Error notification

The Error Notification object class specifies the conditions and actions to be taken when errors are recorded in the system error log. The user specifies these conditions and actions in an Error Notification object.

Each time an error is logged, the error notification daemon determines if the error log entry matches the selection criteria of any of the Error Notification objects. If matches exist, the daemon runs the programmed action, also called a notify method, for each matched object.

The Error Notification object class is located in the /etc/objrepos/errnotify file. Error Notification objects are added to the object class by using Object Data Manager (ODM) commands. Only processes running with the root user authority can add objects to the Error Notification object class. Error Notification objects contain the following descriptors:

en_alertflg
Identifies whether the error can be alerted. This descriptor is provided for use by alert agents associated with network management applications using the SNA Alert Architecture. The valid alert descriptor values are:
TRUE
can be alerted
FALSE
cannot be alerted
en_class
Identifies the class of the error log entries to match. The valid en_class descriptor values are:
H
Hardware Error class
S
Software Error class
O
Messages from the errlogger command
U
Undetermined
en_crcid
Specifies the error identifier associated with a particular error. An error identifier can be any numeric value that is valid as a Predefined Attribute (PdAt) object class attribute value. The errpt command displays error identifiers as hexadecimal. For example, to select an entry that the errpt command displays with IDENTIFIER: 67581038, specify en_crcid = 0x67581038.
en_dup
If set, identifies whether duplicate errors as defined by the kernel should be matched. The valid en_dup descriptor values are:
TRUE
Error is a duplicate.
FALSE
Error is not a duplicate.
en_err64
If set, identifies whether errors from a 64-bit or 32-bit environment should be matched. The valid en_err64 descriptors value are:
TRUE
Error is from a 64-bit environment.
FALSE
Error is from a 32-bit environment.
en_label
Specifies the label associated with a particular error identifier as defined in the output of the errpt -t command.
en_method
Specifies a user-programmable action, such as a shell script or command string, to be run when an error matching the selection criteria of this Error Notification object is logged. The error notification daemon uses the sh -c command to execute the notify method.

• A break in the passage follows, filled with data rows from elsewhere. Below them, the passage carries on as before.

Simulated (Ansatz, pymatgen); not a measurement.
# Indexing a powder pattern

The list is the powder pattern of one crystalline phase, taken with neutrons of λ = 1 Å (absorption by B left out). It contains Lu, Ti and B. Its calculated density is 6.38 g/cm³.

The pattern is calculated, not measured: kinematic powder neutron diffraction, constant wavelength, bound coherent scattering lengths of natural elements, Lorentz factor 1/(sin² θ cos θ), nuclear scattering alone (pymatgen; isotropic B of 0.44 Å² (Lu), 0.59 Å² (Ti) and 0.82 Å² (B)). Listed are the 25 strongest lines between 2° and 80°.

The following key words are automatically expanded by the error notification daemon as arguments to the notify method.

$1
Sequence number from the error log entry
$2
Error ID from the error log entry
$3
Class from the error log entry
$4
Type from the error log entry
$5
Alert flags value from the error log entry
$6
Resource name from the error log entry
$7
Resource type from the error log entry
$8
Resource class from the error log entry
$9
Error label from the error log entry
en_name
Uniquely identifies the object. This unique name is used when removing the object.
en_persistenceflg
Designates whether the Error Notification object should be automatically removed when the system is restarted. For example, to avoid erroneous signaling, Error Notification objects containing methods that send a signal to another process should not persist across system restarts. The receiving process and its process ID do not persist across system restarts.

The creator of the Error Notification object is responsible for removing the Error Notification object at the appropriate time. In the event that the process terminates and fails to remove the Error Notification object, the en_persistenceflg descriptor ensures that obsolete Error Notification objects are removed when the system is restarted.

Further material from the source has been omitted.